Soooo . . . you remember that musical I told you about? Did I mention that it involves lots of romantic angst? My co-star and I are completely smitten with each other, only to find ourselves on opposite sides of the Union. He is the superintendent of all us factory workers, and I am the head of the Union's Grievance Committe. This causes terrible turmoil. It also causes lots of love scenes. Translation: I have to kiss a total stranger.

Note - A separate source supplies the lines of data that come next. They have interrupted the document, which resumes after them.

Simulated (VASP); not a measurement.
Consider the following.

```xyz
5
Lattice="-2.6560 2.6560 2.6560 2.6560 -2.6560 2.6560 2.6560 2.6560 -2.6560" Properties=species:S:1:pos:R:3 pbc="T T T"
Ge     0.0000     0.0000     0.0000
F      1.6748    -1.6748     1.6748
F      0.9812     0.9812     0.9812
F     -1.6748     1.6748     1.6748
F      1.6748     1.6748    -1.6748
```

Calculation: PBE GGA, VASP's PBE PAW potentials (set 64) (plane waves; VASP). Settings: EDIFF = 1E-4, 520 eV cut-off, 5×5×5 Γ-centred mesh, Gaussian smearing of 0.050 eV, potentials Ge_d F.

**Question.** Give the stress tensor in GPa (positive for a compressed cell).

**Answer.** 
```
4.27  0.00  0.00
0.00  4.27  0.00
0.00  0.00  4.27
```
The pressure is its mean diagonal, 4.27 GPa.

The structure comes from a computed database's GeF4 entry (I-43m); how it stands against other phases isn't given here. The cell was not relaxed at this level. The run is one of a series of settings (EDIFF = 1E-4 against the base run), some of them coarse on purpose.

Now, my stranger happens to be a very talented, very professional guy who has lots of theatre experience under his belt and tackles these scenes like the pro he is. I, however, collapse into fits of school-girl giggles when things get mushy. Granted, we've only rehearsed the Big Intense Love Scene a few times. It goes like this . . . my Pop just left us alone in the house for the evening. Sid is trying desperately to make a move, and I'm dodging all advances with small talk. Since this is a musical, naturally he spontaneously bursts into a beautiful ballad called - you guessed it - "Small Talk." He is wooing me with lines like "I don't want to talk small talk, I've got better things for your lips to do", and I'm piping in with silly little things like "What do you think they charge for ham now?" He's kissing my hand, wrapping his arms around me, nuzzling my neck, etc., and I just keep ducking away at just the right moment. Inevitably, though, we kiss at the end of the song.
Only, we haven't actually rehearsed the kiss yet. I can't help it. It is WEIRD to be affectionate with someone other than your husband, even when your husband has given you his blessing.
I realize that I'm not the first person to have to deal with this, and probably not the first to find it awkward. I suppose I will just have to put on my big-girl panties. The one thing I am sure of is that I want to do a good job, so I have to just give it my all. We have rehearsal again tomorrow, so I'll let you know how it goes.